This package provides two geoms, geom_ridgeline
and geom_joy
. The former takes height values directly to draw ridgelines, and the latter first estimates data densities and then draws those using ridgelines.
The geom geom_ridgeline
can be used to draw lines with a filled area underneath.
library(ggplot2)
library(ggjoy)
data <- data.frame(x = 1:5, y = rep(1, 5), height = c(0, 1, 3, 4, 2))
ggplot(data, aes(x, y, height = height)) + geom_ridgeline()
Negative heights are allowed, but are cut off unless the min_height
parameter is set negative as well.
# for side-by-side plotting
library(cowplot); theme_set(theme_gray())
data <- data.frame(x = 1:5, y = rep(1, 5), height = c(0, 1, -1, 3, 2))
plot_base <- ggplot(data, aes(x, y, height = height))
plot_grid(plot_base + geom_ridgeline(),
plot_base + geom_ridgeline(min_height = -2))
Multiple ridgelines can be drawn at the same time. They will be ordered such that the ones drawn higher up are in the background. When drawing multiple ridgelines at once, the group
aesthetic must be specified so that the geom knows which parts of the data belong to which ridgeline.
d <- data.frame(x = rep(1:5, 3), y = c(rep(0, 5), rep(1, 5), rep(2, 5)),
height = c(0, 1, 3, 4, 0, 1, 2, 3, 5, 4, 0, 5, 4, 4, 1))
ggplot(d, aes(x, y, height = height, group = y)) + geom_ridgeline(fill = "lightblue")
It is also possible to draw ridgelines with geom_joy
if we set stat="identity"
. In this case, the heights are automatically scaled such that the highest ridgeline just touches the one above at scale=1
.
ggplot(d, aes(x, y, height = height, group = y)) +
geom_joy(stat = "identity", scale = 1)
The geom geom_joy
calculates density estimates from the provided data and then plots those, using the ridgeline visualization. The height
aesthetic does not need to be specified in this case.
ggplot(iris, aes(x = Sepal.Length, y = Species)) + geom_joy()
There is also geom_joy2
, which is identical to geom_joy
except it uses closed polygons instead of ridgelines for drawing.

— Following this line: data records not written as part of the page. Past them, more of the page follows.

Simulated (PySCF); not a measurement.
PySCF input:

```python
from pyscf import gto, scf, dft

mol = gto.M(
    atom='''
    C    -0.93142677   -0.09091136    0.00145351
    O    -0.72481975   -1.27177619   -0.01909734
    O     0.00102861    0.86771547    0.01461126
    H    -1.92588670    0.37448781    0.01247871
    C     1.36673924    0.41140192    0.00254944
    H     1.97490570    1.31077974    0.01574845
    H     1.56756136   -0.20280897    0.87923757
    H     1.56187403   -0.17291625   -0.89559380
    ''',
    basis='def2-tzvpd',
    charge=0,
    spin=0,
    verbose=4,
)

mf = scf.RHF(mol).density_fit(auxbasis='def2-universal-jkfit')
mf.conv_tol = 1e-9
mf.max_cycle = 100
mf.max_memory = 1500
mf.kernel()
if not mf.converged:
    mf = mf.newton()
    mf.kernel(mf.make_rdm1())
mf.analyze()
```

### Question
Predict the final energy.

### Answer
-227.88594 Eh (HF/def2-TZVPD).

ggplot(iris, aes(x = Sepal.Length, y = Species)) + geom_joy2()
The grouping aesthetic does not need to be provided if a categorical variable is mapped onto the y axis, but it does need to be provided if the variable is numerical.
# modified dataset that represents species as a number
iris_num <- transform(iris, Species_num = as.numeric(Species))
# does not work, causes error
# ggplot(iris_num, aes(x = Sepal.Length, y = Species)) + geom_joy()
# works
ggplot(iris_num, aes(x = Sepal.Length, y = Species_num, group = Species_num)) + geom_joy()
Trailing tails can be cut off using the rel_min_height
aesthetic. This aesthetic sets a percent cutoff relative to the highest point of any of the density curves. A value of 0.01 usually works well, but you may have to modify this parameter for different datasets.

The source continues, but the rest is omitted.